Bitcoin market Watch
After two years of lackluster returns, the price of a single coin soared more than 100% this year — putting bitcoin on track for its best annual performance since 2013. A wave of exuberance carried bitcoin from around $90 in January of that year to an all-time high of $1, 242.
Bitcoin’s market capitalization sailed past $14.5 billion as the price of a single coin traded as high as $913 a coin on Friday, according to Coin Market Cap, as its market capitalization to sail past the $14 billion mark, eclipsing the market value of, say, Twitter Inc.
Bitcoin analysts attribute this year’s advance to several factors: increasing adoption of bitcoin among professional investors, improving market fundamentals and a perception that the world’s largest economies are growing increasingly unstable.
“You’re talking about the eurozone fracturing, you’re talking about the Chinese yuan devaluation, you’re talking about Trump’s curveballs, ” said Charles Hayter, founder and CEO of CryptoCompare, a company engaged in bitcoin data and analytics.
The shift in bitcoin’s valuation is only part of the story. Trading volume has also increased dramatically in 2016, peaking at more than $330 million a day over the summer. Finally, the bitcoin market is liquid enough to allow professional traders to enter and exit positions without losing their shirt, as Hayter put it.
In September 2015, the U.S. Commodity Futures Trading Commission declared bitcoin and other digital currencies to be commodities falling under its purview. By this standard, bitcoin has been the best performer in its asset class, surpassing coffee (up 9.6%), soybeans (15%), crude oil (43.1%) and gold (6.7%).
On a percentage basis, a few other cryptocurrencies may have outperformed bitcoin, but their extremely low valuations mean they’re largely irrelevant to the global investing community. One example is Ethereum, the world’s second-largest cryptocurrency. In January, a single ether token was worth $1. Now, it’s worth $7. Its price peaked above $20.

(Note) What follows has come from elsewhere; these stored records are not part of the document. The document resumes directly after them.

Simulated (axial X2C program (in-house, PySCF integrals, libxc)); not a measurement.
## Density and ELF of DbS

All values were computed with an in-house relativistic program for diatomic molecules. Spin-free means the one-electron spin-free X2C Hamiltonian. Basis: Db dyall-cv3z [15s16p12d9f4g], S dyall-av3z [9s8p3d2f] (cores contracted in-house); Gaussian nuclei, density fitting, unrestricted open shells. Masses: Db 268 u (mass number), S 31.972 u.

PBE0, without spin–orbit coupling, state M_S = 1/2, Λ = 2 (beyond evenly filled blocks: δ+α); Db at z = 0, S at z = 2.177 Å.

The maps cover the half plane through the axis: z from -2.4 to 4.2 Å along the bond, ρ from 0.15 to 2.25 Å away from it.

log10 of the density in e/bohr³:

Investors who’ve held on to bitcoin since the price collapsed in 2014 should be thanking the Chinese government. Trading volume on Chinese cryptocurrency exchanges outpaced volume in the U.S. by several orders of magnitude, Hayter said, signifying a massive increase in demand among Chinese investors.
The sharp decline in the value of the Chinese yuan, also known as the renminbi, has been widely credited for this surge. China’s central bank has tried to slow the currency’s decline by liquidating some of its foreign currency reserves, but still the dollar has risen more than 7% to about 7 yuan — the Chinese currency’s weakest level since 2008.
However, whether this demand is sustainable is unclear. Until recently, Chinese authorities had grudgingly tolerated bitcoin, but that could soon change: In November, Bloomberg reported that the Chinese government is exploring ways to stop citizens from using the digital currency to bypass the country’s stringent capital controls.
Institutional investors warm to bitcoin
Slowly but surely, institutional investors are warming to bitcoin.
Over the past year, the Bitcoin Investment Trust GBTC, +3.29% , an investment vehicle launched in 2013 by Grayscale, a subsidiary of the Digital Currency Group Co., has seen its assets under management more than double, from $60 million on Dec. 31, 2015, to $139.5 million as of Wednesday.